MPT efficient frontier

How does one determine what the ef comprises of? I know this is preached in the cfa text, but how does one discover the optimal portfolio in real life?

is this a philosophical question?

Mostly through optimization software. The software will basically try out different combinations of assets and gravitate to the balance that maximizes return (or minimizes risk).

Here is a rudimentary excel approach using solver and the basic standard deviation and return formulas. The inputs would be the expected returns, standard deviations and correlations of multiple asset classes. Calculate the optimal portfolio by solving for the highest sharpe ratio portfolio. copy and past the risk/return and weights to each asset. Then (this is tedious) plug in a series of progressively higher target returns. For each return, solve (using solver) for the portfolio that yields the minimum standard deviation for each target return. Copy and paste the weights, return and standard deviation of each portfolio. Then do a graph of the returns of each return and standard deviation (returns in y axis). This is the efficient frontier. To get the optimal portfolio (RF combined with risky assets), use algebra to solve for the allocation to risk free rate and the optimal (max sharpe ratio) risky portfolio if given either a target risk or return. This would look simpler if I could attach a spreadsheet.

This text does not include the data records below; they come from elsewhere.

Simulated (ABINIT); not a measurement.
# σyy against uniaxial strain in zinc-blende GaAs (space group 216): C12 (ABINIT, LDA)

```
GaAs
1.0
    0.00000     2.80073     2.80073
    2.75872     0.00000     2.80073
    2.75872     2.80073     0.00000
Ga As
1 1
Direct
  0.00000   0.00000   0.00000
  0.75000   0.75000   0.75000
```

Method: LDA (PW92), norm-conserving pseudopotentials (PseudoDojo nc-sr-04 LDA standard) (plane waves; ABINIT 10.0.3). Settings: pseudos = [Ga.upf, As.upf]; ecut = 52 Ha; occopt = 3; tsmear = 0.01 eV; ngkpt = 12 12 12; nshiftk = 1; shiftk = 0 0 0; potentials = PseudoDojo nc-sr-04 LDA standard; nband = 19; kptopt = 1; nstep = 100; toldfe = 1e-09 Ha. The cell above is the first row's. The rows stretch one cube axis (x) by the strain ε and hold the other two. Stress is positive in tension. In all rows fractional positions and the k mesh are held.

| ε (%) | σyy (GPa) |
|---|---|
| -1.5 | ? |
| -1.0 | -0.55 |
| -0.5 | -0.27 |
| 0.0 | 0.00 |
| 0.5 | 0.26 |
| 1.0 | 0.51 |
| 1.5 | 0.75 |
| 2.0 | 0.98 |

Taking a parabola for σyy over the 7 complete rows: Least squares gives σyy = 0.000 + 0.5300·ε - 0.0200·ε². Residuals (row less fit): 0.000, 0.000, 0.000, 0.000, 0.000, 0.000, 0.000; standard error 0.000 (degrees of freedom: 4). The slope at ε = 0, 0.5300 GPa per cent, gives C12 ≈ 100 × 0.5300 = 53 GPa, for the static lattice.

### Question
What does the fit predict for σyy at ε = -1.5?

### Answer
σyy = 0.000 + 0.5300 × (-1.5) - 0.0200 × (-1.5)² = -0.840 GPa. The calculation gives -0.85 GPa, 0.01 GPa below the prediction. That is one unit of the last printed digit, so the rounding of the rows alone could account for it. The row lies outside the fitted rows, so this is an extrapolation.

Thanks everyone. I’m reading through some PM material for Level 2. The efficient frontier comes up again, and a light bulb goes off in my head; how do we find this out in real life? The step by step is not displayed in the CFAI texts. Bchad, do you have information about some ideal optimization software? If it is not too spendy, I may check it out.

Portfolio Optimization appears in the L3 curriculum, so you’ll see it before you’re done with the exams. If you don’t have too many assets in your portfolio, you can build a slightly clunky optimizer in Excel using solver. You need to know how to handle matrix math in Excel, which, if you know the basics of matrix multiplication, you can pick up in an afternoon. That’s probably the cheapest option. You can optimize a portfolio for a specific risk or return level by telling solver to find the Max return (or min risk). To get the frontier though, you’d need to do some VBA to repeat the process for lots of risk levels or return levels. If you have and know how to use Matlab, it has a basic optimizer function built in to it. It’s been a while since I’ve used it, but like excel, to get the efficient frontier, you have to iterate the optimizer through a bunch of different expected returns to trace out the frontier using a for loop or something. I usually found the minimum variance portfolio, and then incremented the risk by some small amount each iteration. You can also do a google search for excel optimizer. I actually did something like this just last weekend and found the Hoadley Portfolio Optimizer, written by this guy in Australia. Look it up if you are interested. Cost is around $100 US, depending on the exchange rate. I haven’t tried it, but have been considering giving the demo a spin. BTW, there are a bunch of problems with using the simple Markowitz efficient frontier. The main problem is that it only works if you know the true expected returns and true risk and true correlations of assets. In practice, you have to estimate them from historical data, some kind of model, or dead reckoning. It turns out that the little errors that can crop up in estimation can have a big effect on the composition of the efficient portfolio, and it can make the portfolio highly concentrated when perhaps it shouldn’t be (because you don’t have fully accurate inputs). Level 3 talks about a few ways people try to deal with that issue, and there is a whole field of research in finance called “Robust Optimization” that tries to deal with the problem of how to optimize when you only have estimates of expected return, rather than true knowledge of what the expected return is.

Try out the software “VisualMVO” from effisols dot com. I spent a day or two last year trying out all the mean/variance optimizers I could get my hands on and this one is by far the best. It uses some sort of quadratic algebra to determine the frontier (instead of trial & error, as is the standard method) so it’s very fast. The free trial version lets you play with a few assets. I found an annoying format related bug when trying to feed it returns from excel but the tech support is good.

Hey KJH, what do you like about VisualMVO versus the others you tried? Did you do the regular or the plus version?

Bump - Interested in learning more about VisualMVO

Visual MVO rocks! Instead of having some software program create zillions and zillions of portfolio combinations, this program creates an efficient frontier using some sort of fancy math I don’t understand. Apparently, I cannot think in abstract mathematical concepts. Whatever, the result is it is fast and allows you to quickly tinker with expected returns, positions limits, and time frames of your data. I use the software in context of a long/short portfolio so that I can see what kind of volatility to expect and so I don’t accidentally weight positions the wrong way. In other words, so I don’t load up on the long side with financials vs. a short position that is just the broad market (that’s an extreme example). If I didn’t have this software I would wonder about how various positions were correlated and if I’m taking unnecessary risk.